Please Cody, yes, you the guy with big stainless-steel thermoplastic bollocks, please, now I want new stuff, like 3D printing bazookas, ammo or landmines!

I already tackled the subject it in this older post but telling that a 3D printer is probably not the best tool to use is not even my point here. Using a 3D printer to print more guns is no surprise, but I wish headlines focus more on noble usage like e-NABLE prosthetics. It is an excellent project, where volunteers 3D print free upper-limb prosthetics, like artificial hands for others. If your printer is idle, you should go and read about them!
E-NABLE: is this not a better use for 3D printing, according to you?
This way we have people printing tools that may harm people, while other people do repair them. Nice absurd world.

Here is my point for once: why do the words gun and freedom have to be put in the same sentence almost each time pro-gunners start to argue? What the heck?



Say, I never felt my freedom is harmed by the lack of firearms in the hands of citizens around me, including in my own hands. Europe has a long tradition on relying exclusively on the authorities to ensure both the freedom and protection of citizens. And any personal bypassing of the law is ... well, illegal.

But that is just my own opinion: guns are physically linked to violence, one way or another.

I expect better arguments from pro-gunners when they want me to change my mind!

Let me re-state it: why do zealots feel the urgent need to justify themselves and feel like I say that all gun owners are stupid? I only consider stupid the law that allows any one to own a gun and to carry it in public. I never said the opinions of others are wrong, and it includes those of gun owners or lovers. Now what happens at home is just personal business and a matter of education.

What really bugs me hard are the wrong arguments that are too often put forward. I like to argue, and I can be wrong, or fail to understand. But I need proofs, actual real statistics, science, sociology. No low-level bullshit motivated by some passion.

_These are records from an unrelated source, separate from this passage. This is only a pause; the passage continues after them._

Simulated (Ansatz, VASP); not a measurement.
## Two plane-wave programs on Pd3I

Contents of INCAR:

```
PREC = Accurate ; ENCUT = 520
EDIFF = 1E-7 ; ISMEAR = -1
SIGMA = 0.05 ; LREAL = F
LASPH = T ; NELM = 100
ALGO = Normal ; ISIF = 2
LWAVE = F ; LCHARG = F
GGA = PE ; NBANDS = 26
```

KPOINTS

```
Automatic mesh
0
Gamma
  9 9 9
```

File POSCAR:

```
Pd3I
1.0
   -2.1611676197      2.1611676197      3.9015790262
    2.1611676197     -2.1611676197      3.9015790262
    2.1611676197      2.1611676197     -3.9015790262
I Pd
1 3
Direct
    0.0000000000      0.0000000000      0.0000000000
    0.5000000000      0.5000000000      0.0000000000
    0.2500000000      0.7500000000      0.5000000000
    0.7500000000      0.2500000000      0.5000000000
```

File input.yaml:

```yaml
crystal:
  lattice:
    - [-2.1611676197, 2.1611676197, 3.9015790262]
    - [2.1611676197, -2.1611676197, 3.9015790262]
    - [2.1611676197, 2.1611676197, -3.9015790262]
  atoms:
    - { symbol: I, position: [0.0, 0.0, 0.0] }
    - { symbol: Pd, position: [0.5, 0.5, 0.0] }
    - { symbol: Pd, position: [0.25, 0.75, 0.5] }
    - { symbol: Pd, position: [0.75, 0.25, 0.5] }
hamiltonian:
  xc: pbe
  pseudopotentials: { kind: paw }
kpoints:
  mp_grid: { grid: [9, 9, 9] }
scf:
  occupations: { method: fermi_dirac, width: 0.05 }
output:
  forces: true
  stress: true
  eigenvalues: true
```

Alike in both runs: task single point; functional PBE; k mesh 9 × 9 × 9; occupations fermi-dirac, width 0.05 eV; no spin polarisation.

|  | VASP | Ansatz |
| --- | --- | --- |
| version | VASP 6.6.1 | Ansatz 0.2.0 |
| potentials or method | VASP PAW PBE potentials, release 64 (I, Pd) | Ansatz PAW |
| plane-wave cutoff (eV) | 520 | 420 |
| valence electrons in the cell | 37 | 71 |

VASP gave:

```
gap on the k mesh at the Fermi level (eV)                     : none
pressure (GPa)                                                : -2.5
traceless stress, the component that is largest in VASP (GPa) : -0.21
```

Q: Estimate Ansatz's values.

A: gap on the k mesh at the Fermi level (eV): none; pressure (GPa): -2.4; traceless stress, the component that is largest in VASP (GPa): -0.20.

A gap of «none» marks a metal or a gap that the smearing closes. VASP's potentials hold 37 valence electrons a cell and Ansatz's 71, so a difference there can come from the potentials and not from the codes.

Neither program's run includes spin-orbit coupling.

Education is harder than passion. Guts and feelings are just not enough (Calvin & Hobbes of course)
My biggest complaint are falsified arguments used to "counteract" gun-skeptics, or out-of-scope arguments like "cars are killing more". Hey, life kills at 100% rate - so what? By the way, even that argument seems to be wrong. Check, e.g. The Economist: "A gun is now more likely to kill you than a car is". Well... in the USA of course!

Most often people revert to individual cases where a gun would have "avoided" a problem (usually a shooting, how ironic!). It may be true indeed, but I believe in more scientific methods such as statistics. Individual counter-examples do not make the rule. They lead nowhere and sterilize the debate. Headlines are crap. Real studies rules.

Inductive reasoning is to make broad generalizations from specific observations, and it may be plain wrong: "Harold is a grandfather. Harold is bald. Therefore, all grandfathers are bald." (from livescience, a nice read on the scientific method).

But more than half of the population keep on using such individual statements to argue, never to try and get a bigger non-passionate picture.

See, when a raper is caught, nobody asks for all men to be sterilized! But that's as much as a scientific reasoning for me as the NRA saying that there should be armed guards in schools to shoot down armed students (i.e. "save lives"?). Actually, they would better close schools then, and bingo, 100% guaranteed no more homicide at school!

So? A weapon is a weapon. And a weapon adds surrouding danger.

Of course, there are fundamentally different views at play here. But once again, it did not say that shooting cans is not funny. And I can play paintball or laser quest games to fire at each other and have fun (I did).

But a real weapon is a real weapon. I would keep saying what I say, even for people that print knives with their 3D printer: not that interesting at best once done, and in any case dangerous when they they are carried in public. Who decides who may carry a gun? Who is the "good guy" and who is the "bad guy"? Seriously, if bad guys carry guns as much as good guys do, nothing gets solved, but "collateral damage" occurs invariably. Oh, what a funky name to say "innocent people deaths".

Is world is safer without guns in the public. I do think so, but...

As for me, I am still glad and I feel safer that no one but hunters own a gun here in France (and most of Europe). Unsurprisingly, the latter do account for so many "accidents" in the south of France, namely 16 deaths in 2014 (which is sounds so many, how stupid).

Technically and factually, a gun is a dangerous tool that allows any small kid or idiot to kill someone, and it happens just more often where guns are legal to carry in public, and to some extent also when owning a gun is made easy (see below for my moderation). A weapon may kill. No weapon cannot kill, period. More weapons around is more deaths, be it guns, knives or fists. The more you know there are many weapons around, the more you get nervous and you are prone to be aggressive with your own.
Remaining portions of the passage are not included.